Turning inland towards the west you can see Lough Neagh, a sliver of water on the horizon. Further south Slieve Gullion in south Armagh, the Cooley Mountains in Louth and southern slopes of the Mournes merge into a single landscape. The higher slopes of the Mournes are much closer and from this height you get a sense of their layout and how they rise and fall away, unfolding and rippling before cascading into the Irish Sea. Newcastle is clearly visible, Murlough Bay, Dundrum and to the east the drumlins of Lecale, cut from the Ards Peninsula by Strangford Lough.

At the summit of Sliever Croob is a small cairn – the mountain it is known as the Twelve Cairns – while its official name comes from the Irish Sliabh Crúb, ‘the mountain of the hoof’. The lower slopes are also worth exploring, with an impressive network of footpaths and not-too-busy roads allowing good access to the surrounding countryside.

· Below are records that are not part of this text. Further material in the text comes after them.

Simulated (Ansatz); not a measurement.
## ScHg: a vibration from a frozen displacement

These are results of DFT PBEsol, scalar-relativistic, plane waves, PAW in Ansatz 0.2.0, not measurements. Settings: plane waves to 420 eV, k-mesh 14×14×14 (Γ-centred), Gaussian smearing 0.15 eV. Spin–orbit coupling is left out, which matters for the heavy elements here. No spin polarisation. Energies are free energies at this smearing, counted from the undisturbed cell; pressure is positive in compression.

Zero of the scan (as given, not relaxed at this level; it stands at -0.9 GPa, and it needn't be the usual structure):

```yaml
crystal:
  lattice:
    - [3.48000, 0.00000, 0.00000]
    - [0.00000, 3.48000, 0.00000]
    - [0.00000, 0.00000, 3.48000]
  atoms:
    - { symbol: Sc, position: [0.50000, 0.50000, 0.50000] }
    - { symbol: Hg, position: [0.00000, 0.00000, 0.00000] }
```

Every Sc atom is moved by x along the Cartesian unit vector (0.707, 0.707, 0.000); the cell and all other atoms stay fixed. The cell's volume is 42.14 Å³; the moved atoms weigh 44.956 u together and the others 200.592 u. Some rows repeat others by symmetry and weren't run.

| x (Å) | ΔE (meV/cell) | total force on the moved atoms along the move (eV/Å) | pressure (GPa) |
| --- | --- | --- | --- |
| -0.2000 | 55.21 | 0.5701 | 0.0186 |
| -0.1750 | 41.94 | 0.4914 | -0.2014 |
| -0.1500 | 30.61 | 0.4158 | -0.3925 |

Unmissable is Legananny Dolmen, a quite small but superbly evocative structure which has stood against a stunning backdrop of the Mournes for around 4,000 years. Also a short walk away is Finnis Souterrain, which probably dates to the early Christian period – an underground series of passages, which would have been used to hide people and goods from marauding invaders. Unfortunately it was waterlogged when I crawled in on Tuesday, but it’s there for another day.

Finally, after a morning of being battered by the wind on the summit of a mountain, pondering on the engineering skills of Neolithic man and crawling down a flooded ancient passageway, I needed some nourishment. If you’re in this countryside between Dromara and Castlewellan, the superbly named Turnip House offers the best vegetable soup you could have, setting you up for another few hours of climbing and clambering.